Let $\tau$ be purely imaginary and in upper half of complex plane and let $$q=\exp(2\pi i\tau) \in(0,1)$$ be the corresponding nome. Consider the elliptic modulus $k\in(0,1)$ corresponding to nome $q$ given in terms of $q$ via Jacobi theta functions $$k=\frac{\vartheta_{2}^{2}(q)}{\vartheta _{3}^{2}(q)},\,\vartheta_{2}(q)=\sum_{n\in\mathbb {Z}} q^{(n+(1/2))^{2}},\,\vartheta _{3}(q)=\sum_{n\in\mathbb {Z}} q^{n^2}\tag{1}$$ Let $k'=\sqrt {1-k^2}$ and we further define elliptic integrals $$K=K(k) =\int_{0}^{\pi/2}\frac{dx} {\sqrt{1-k^2\sin^2 x}}, \, K'=K(k') \tag{2}$$ The circle of these definitions is finally completed by the formula $$\frac{K'} {K} =-2i\tau\tag{3}$$ Let $\tau'$ be another purely imaginary number in upper half of the complex plane such that $$\frac{\tau'} {\tau} =r\in\mathbb {Q} ^{+} \tag{4}$$ Let the corresponding nome be $q'=\exp(2\pi i\tau') $ and the elliptic moduli be $l, l'=\sqrt{1-l^2}$ and the elliptic integrals based on these moduli be denoted by $L, L'$. Then from the relation $\tau'=r\tau$ we get via $(3)$ the modular equation $$\frac{L'} {L} =r\frac{K'} {K}, r\in\mathbb {Q} ^{+} \tag{5}$$ Under these circumstances Jacobi proved using the transformation of elliptic integrals that the relation between moduli $k, l$ is algebraic and the ratio $K/L$ is an algebraic function of $k, l $.

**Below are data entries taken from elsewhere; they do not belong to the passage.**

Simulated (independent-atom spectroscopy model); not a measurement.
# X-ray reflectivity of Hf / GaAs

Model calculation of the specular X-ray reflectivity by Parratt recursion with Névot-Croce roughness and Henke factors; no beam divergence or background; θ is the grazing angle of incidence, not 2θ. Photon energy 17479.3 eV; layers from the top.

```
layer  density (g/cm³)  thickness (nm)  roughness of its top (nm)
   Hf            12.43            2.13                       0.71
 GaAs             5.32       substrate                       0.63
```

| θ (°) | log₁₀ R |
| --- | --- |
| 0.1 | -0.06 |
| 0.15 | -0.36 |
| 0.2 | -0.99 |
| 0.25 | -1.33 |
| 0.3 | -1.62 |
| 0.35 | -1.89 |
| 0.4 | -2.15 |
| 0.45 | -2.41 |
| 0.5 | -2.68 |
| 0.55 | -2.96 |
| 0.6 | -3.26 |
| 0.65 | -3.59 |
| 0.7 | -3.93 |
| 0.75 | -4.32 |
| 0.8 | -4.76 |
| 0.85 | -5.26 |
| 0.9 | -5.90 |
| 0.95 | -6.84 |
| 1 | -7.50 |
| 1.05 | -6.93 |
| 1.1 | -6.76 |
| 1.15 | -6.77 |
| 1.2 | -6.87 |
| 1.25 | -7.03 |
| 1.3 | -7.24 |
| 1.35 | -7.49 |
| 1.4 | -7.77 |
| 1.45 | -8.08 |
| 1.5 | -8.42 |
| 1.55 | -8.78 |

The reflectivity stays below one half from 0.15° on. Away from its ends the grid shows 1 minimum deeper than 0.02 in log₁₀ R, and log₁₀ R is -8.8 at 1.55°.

The Dedekind's eta function is related to elliptic integrals via the relation $$\eta(\tau) =q^{1/24}\prod_{n=1}^{\infty} (1-q^n)=2^{-1/6}\sqrt{\frac{2K}{\pi}}k^{1/12}k'^{1/3}\tag{6}$$ Now let $\tau=i/2$ so that $q=e^{-\pi} $ and then from $(3)$ we have $K=K'$ so that $k=k'=1/\sqrt{2}$ and it is well known that for this value of $k$ we have $$K(k) =\frac{\Gamma^{2}(1/4)} {4\sqrt{\pi}} \tag{7}$$ From $(6)$ it now follows that $\eta(\tau) =\eta(i/2)$ is an algebraic multiple of $\Gamma (1/4)\pi^{-3/4}$.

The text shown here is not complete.